As a new producer/director or theater, or as just a friend of theater, one of the first questions you may have is “How do you find a play to do?”

It’s not as difficult as it sounds – in fact, there are more plays out there, waiting to be performed, than any person could possibly do in a lifetime. There are millions of people who have written plays – some great, some terrible – who would love to have you read, admire, and produce their creation.

The easiest way to find a play is to get a catalog of plays. There are many companies who do just that. These publishing companies acquire the rights to publish and handle the work of playwrights. They put these plays together in catalogues and hope that someone like you will be intrigued enough by the write-up in the catalog to want to purchase and read the play.

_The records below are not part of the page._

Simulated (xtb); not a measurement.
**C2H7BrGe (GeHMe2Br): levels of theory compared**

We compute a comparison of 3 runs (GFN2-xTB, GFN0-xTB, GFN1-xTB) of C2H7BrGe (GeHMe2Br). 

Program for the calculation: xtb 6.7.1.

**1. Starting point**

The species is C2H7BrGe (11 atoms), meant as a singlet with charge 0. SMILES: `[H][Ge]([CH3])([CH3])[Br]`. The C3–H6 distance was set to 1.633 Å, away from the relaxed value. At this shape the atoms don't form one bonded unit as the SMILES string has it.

These companies are in business to get plays read and produced. That is how they make their money. Therefore, they are very helpful and accommodating to your needs. They have on-line resources that are designed to make it easy for you to find many, many plays that suit your needs and interests.

You can find classics, musicals, dramas, comedies, mysteries, plays for youth, plays for older actors. You can find Christmas plays, Halloween plays, Valentine’s Day plays, You can find plays for elementary school, junior high school, high school, college and community theater. You can find plays for one person, two people, thirty or more, and everything in between. You can find plays by authors that everyone has heard of. You can find plays by authors whom no one has heard of. You can find “full-length” plays, one-act plays, and ten-minute plays. You can find plays for women, men, gay, Asian, African-American, Jewish, Latino actors, and any combination thereof.

If there is a play that you have heard of or seen (stage play- movies and television are a whole different ballgame) and you want to read it, you can do it. Some may be easier to find than others, but it can be done. The cost of buying a “perusal” copy is usually low enough that most theater professionals have hundreds, if not thousands of copies of plays that they have purchased. Perusal copies allow a person to decide if they like the play enough that they want to produce it. The situation is a little different for musicals but the general idea is the same. Of course, many plays, particularly those considered “classics” are available in libraries and on-line. Many are also available in collections.

The editions of plays that script publishing companies sell are usually acting editions. Acting editions are not the large, pretty, glossy scripts that you find in a bookstore. They are usually small enough to fit, folded, in a jeans back pocket, where they will often be found during rehearsal. They are printed on relatively coarse paper and are meant to be written in (pencil only, please) and can take many erasures (I told you to use pencil) because the actor, hopefully, writes their notes in this script. The more well-known the playwright (Christopher Durang, for example) or the more successful the play (Tony Award winning, for example) the glossier the edition.

Some plays are only available in manuscript form – that is, printed out on sheets of regular paper. If you download scripts off the internet, of course that will be the form you will print out.

It is never, ever, a good idea to make a copy of a play. The simple reason is that writers depend on you buying their creations in order to make a living. If you just copy their stuff, they never see a penny and go broke. Enough said, don’t make copies.

So, if you are looking for a play, have no fear. You will not have any problem finding one. Your problem will be in choosing among the hundreds that will interest and intrigue you.